Saving the Greek Sinner

The euro’s current weakness has one culprit: Greece. At 14% of GDP, Greece’s latest current-account deficit was the largest of the euro-zone countries after Cyprus. Its debt-to-GDP ratio stood at 113% by the end of 2009. As this year’s deficit is projected to be more than 12% of a shrinking GDP, the debt-to-GDP ratio will soar above 125% by the end of 2010, the highest in the euro zone.
2010.03.03., szerda 05:30

Investors have reacted by trying to get out of the euro and, in particular, steer clear of Greek government debt. Greece had to offer them increasingly higher interest rates to stay put. In January, the interest premium was 2.73 percentage points relative to German public debt. If this premium prevails, Greece will have to pay €7.4 billion more in interest per year on its €271 billion debt than it would have to pay at the German rate.

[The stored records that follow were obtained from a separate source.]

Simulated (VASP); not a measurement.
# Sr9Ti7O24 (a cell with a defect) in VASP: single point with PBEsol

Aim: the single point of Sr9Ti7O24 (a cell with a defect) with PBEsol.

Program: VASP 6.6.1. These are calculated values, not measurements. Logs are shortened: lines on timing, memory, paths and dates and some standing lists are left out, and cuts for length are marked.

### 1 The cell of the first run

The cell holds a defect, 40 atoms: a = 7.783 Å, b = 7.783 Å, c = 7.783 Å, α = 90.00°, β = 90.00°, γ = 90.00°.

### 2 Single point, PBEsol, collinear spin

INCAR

The problem is not only the premium itself, but the imminent risk that Greece will not be able to find the €53 billion it needs to service its debt falling due in 2010, let alone the estimated additional €30 billion to finance the new debt resulting from its projected budget deficit.

The Greek disaster was possible because its government deceived its European partners for years with faked statistics. In order to qualify for the euro, the Greek government asserted that its budget deficit stood at 1.8% of GDP in 1999 – well below the 3%-of-GDP limit set by the Maastricht Treaty.

That figure, we now know, had no basis in reality. After euro banknotes with Greek motifs had already been printed and distributed, Eurostat, Europe’s statistics agency, reported that Greece’s deficit had actually been 3.3 % of GDP in 1999. Yet the revised number was also overly generous, and Eurostat later withdrew it.

Today, no official figure on the budget deficit in 1999, the year on which the EU based its decision about Greece’s entry, is available. Reports issued by Greece in 2009 were similarly misleading, jumping from 5% of GDP to 12.7% after Eurostat had a closer look.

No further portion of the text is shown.